Long-read

Why the war poets matter

Too many now view them as upper-class, unrepresentative snobs. They are much more than that.

James Heartfield

Topics Books Culture

Almost exactly a hundred years ago, Wilfred Owen, a schoolteacher and second lieutenant in the Manchester Regiment during the First World War, was killed during an attack on German positions near the village of Joncourt, in northern France. Owen was awarded the Military Cross – posthumously – but he is best known for his anti-war poems, ‘Dulce et Decorum Est’, ‘Anthem for Doomed Youth’ and ‘Strange Meeting’.

The poems are very strong, and, along with the work of Owen’s friend Siegfried Sassoon, also a poet and a captain in the Royal Welsh Fusiliers, and other works by Ivor Gurney and Robert Graves, they added up to a harsh condemnation of war and the propaganda of war. The ‘war poets’, as this group are now routinely known, have become a staple of English literature that most schoolchildren in Britain will study, and not a few abroad.

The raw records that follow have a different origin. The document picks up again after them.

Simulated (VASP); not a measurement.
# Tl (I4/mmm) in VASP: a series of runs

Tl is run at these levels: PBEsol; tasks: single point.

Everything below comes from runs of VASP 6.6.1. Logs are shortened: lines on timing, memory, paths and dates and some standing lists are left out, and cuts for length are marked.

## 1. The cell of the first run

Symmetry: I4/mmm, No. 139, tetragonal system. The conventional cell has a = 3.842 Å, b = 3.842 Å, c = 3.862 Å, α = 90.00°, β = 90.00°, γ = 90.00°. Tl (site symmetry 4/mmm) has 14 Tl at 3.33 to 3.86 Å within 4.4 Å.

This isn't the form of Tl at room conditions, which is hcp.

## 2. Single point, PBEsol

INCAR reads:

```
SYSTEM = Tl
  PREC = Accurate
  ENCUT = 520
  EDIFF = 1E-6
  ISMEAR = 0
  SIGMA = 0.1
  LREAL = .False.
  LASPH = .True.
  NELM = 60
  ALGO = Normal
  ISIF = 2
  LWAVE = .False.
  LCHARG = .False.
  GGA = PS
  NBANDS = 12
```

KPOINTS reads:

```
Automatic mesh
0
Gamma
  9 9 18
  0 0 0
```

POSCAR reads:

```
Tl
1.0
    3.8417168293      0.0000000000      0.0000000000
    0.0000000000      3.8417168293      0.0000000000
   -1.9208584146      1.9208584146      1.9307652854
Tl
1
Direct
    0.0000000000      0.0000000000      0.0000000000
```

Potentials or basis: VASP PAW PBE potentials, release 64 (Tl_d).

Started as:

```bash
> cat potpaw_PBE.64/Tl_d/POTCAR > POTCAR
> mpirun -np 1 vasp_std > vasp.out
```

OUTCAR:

In the classroom, the war poets make for a great lesson. Children learn to step outside of one kind of account, the patriotic one, and then criticise it from the outside. When the class intones ‘the old lie’ ‘Dulce et decorum est pro patria mori’ a shiver runs through them. The Latin phrase is the first line of an ode by Roman poet Horace, meaning ‘it is sweet and glorious to die for one’s country’. The line was used in many patriotic eulogies and sermons and was inscribed on the wall of the chapel of the Royal Military College at Sandhurst.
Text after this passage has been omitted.